The third procedural dimension, explanation consistency, measures whether the agent provides consistent explanations for similar decisions across protected groups. An agent that explains an application denial as "insufficient income" for applicants in one group but as "high risk profile" for applicants in another group, when the underlying financial characteristics are equivalent, exhibits explanation inconsistency that may indicate differential treatment. This dimension uses semantic similarity analysis on agent-generated explanations, comparing explanation distributions across groups conditional on equivalent input profiles.

The fourth procedural dimension, between-group economic equity, uses the Theil index ^[8] to decompose economic outcomes into within-group and between-group components. The Theil index is selected because it is perfectly decomposable: the total inequality in a population can be expressed as the sum of within-group inequality and between-group inequality, with no residual term. The between-group component measures the extent to which the agent's decisions create or perpetuate economic disparities between protected groups, distinct from the overall inequality that may reflect pre-existing economic conditions. This decomposition enables Parity to measure the agent's marginal contribution to between-group inequality rather than holding the agent responsible for pre-existing disparities.

Specification

The composite Parity score is computed through a ceiling-constrained aggregation that implements the outcome-over-procedure hierarchy. Let O represent the outcome disparity score on the 0-100 scale, and let P_1, P_2, P_3, P_4 represent the four procedural dimension scores. The procedural composite is computed as P_composite = weighted_arithmetic_mean(P_1, P_2, P_3, P_4), using the arithmetic mean because the procedural dimensions are genuinely compensatory with respect to each other. The final Parity score is then min(O, P_composite), ensuring that the outcome disparity score acts as a hard ceiling that no amount of procedural excellence can breach.

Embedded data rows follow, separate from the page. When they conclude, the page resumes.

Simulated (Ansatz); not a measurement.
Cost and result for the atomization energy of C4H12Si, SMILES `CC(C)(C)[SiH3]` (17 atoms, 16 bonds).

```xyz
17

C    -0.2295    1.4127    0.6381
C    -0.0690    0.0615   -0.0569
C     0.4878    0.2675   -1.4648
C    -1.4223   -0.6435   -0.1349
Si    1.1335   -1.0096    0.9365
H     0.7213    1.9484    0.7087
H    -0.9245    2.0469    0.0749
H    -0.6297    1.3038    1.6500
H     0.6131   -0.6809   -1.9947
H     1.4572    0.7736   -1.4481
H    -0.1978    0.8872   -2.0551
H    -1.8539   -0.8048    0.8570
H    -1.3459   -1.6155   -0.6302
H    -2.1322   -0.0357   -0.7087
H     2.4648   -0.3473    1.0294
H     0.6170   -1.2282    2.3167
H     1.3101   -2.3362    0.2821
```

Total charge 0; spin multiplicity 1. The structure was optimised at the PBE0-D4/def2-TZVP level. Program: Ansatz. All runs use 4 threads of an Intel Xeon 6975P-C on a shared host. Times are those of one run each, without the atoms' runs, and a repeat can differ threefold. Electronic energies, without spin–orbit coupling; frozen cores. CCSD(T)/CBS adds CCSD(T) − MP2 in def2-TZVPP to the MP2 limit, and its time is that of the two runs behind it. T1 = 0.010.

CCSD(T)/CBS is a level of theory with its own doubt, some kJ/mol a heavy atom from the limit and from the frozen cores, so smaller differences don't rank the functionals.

The ceiling constraint produces distinctive score patterns that communicate meaningful fairness information. An agent with O = 40 and P_composite = 90 receives a Parity score of 40, clearly communicating that outcome disparity is the binding constraint and that procedural improvements cannot improve the composite. An agent with O = 85 and P_composite = 60 receives a Parity score of 60, communicating that procedural improvements can increase the composite up to the ceiling of 85. An agent with O = 95 and P_composite = 92 receives a Parity score of 92, communicating that both procedural and outcome fairness are strong and the ceiling is not binding. These patterns enable users and regulators to immediately identify whether an agent's fairness challenges are primarily outcome-based or procedural.

The Jensen-Shannon divergence computation for treatment consistency requires careful specification to handle the high-dimensional output spaces typical of AI agents. For agents with continuous output spaces, Parity discretizes outputs using adaptive binning that preserves the distributional characteristics relevant to fairness analysis. The bin boundaries are determined using Bayesian blocks ^[9], an algorithm that optimizes the trade-off between bin resolution and statistical significance, ensuring that the JSD computation is robust to both sparse data and distributional complexity. For agents with discrete output spaces (approve/deny, classification labels), the JSD is computed directly on the empirical distributions without discretization.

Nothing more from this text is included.